Fine, I guess I’ll move on to our main characters. Just . . . DM me, Agent O.
Molly (Tessa Thompson) has spent her whole life trying to find MIB headquarters, and let me tell you, seeing her walk through the doors with her I found you swagger is oh so satisfying. Chef kisses to Tessa Thompson, who gets to rock that dark suit for about 95 percent of the movie. She is exactly what I wanted to see in the 2002 sequel—a smart, finely dressed woman who blasts away space vermin and proves her worth to the entire organization. Then there’s Agent H, played by Chris Hemsworth, who must have a clause in his contract to have at least one total heartthrob moment in each movie he’s in. I ain’t even mad about it. Neither is the internet, which has dubbed him and Tessa a bisexual/pansexual dream come true. H may have more experience, but it’s clear he needs the newly recruited Agent M to rein him in. It’s not that he’s stupid, he’s just a bit full of himself after saving the world this one time at band camp—erm, Paris. To be fair, his arrogance isn’t his fault. The agency’s leader, High T (Liam Neeson), is constantly making excuses for H, coddling him as he swears up and down that he’s good at his job, he just . . . makes a mess . . . sometimes.

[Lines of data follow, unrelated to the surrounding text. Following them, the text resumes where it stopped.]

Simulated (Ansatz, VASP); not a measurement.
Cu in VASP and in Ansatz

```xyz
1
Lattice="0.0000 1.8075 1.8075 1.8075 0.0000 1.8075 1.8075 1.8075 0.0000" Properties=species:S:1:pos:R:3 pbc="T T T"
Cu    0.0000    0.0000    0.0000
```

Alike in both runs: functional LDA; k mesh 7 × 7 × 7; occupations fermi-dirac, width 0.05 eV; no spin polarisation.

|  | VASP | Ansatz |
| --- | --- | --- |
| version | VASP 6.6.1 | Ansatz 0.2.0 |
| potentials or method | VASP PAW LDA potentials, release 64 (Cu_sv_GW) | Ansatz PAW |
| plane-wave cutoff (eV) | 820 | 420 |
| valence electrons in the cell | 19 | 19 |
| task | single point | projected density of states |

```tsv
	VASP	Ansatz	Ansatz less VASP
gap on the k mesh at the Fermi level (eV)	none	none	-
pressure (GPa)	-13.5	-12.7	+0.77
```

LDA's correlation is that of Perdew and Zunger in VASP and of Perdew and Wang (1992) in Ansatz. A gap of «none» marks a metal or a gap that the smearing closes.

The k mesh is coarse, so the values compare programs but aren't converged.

Much like they did in Thor: Ragnarok, Thompson and Hemsworth have amazing on-screen chemistry. You get the feeling that they are true #friendshipgoals and are thoroughly enjoying these cosmic adventures they keep going on. Simply put, these two make the movie—along with, I’m surprised to say, their nonhuman sidekick. A lot of movies like this feel the need to insert the quirky mascot that’ll most likely entertain the kids as they munch on popcorn. Their jokes tend to be harmless but can wear out their welcome, the puns becoming the equivalent of jingling your keys in front of a baby to get them to smile. But Pawny (voiced by Kumail Nanjiani) is actually equal parts funny and useful, making you appreciate the trio as a trio and not the two leads and that thing that’s grating on my nerves.
Despite all this, I have two issues with the movie, and unfortunately, they are things that could potentially kill it for other viewers. The plot itself is, well, a bit meh. It’s not bad, but it won’t knock your socks off, either. And the same can be said about the movie’s villains. The twin aliens pursuing our heroes are dope as hell, and the choreography of Les Twins is at times mesmerizing to watch. However, they don’t offer much beyond “Damn, those are some cool moves.” Basically, they’re like the Twins in the second Matrix movie—you’ll remember how cool they looked and their fluid movements, but you’d be hard-pressed to remember their names. (Which is fine, I guess, because neither movie’s set of twins gets actual names in the credits.)
This wouldn’t be a problem if Men in Black’s twins were just henchmen like The Matrix’s, but as it stands they’re the antagonists our heroes deal with the most. Sadly, this lack of personality is kind of a theme with the movie’s antagonists. Don’t get me wrong, they’re fun, but they aren’t particularly memorable. Riza (Rebecca Ferguson), for example, is built up as someone to be feared, but in the end she’s just . . . there.
Normally, this would kill a movie for me, as I need the story and the main conflict to be engaging. But honestly? Men in Black: International gave me exactly what I wanted: a chance to sit down, have some laughs, and stare at the visuals on the screen. The dynamic between Thompson and Hemsworth alone is worth the price of admission. Basically, I went into the movie the same way I did back in 1997—ready for a summer blockbuster with cool effects, an interesting world, and characters I adore. And if you go in with that mindset, you’ll have a good time too.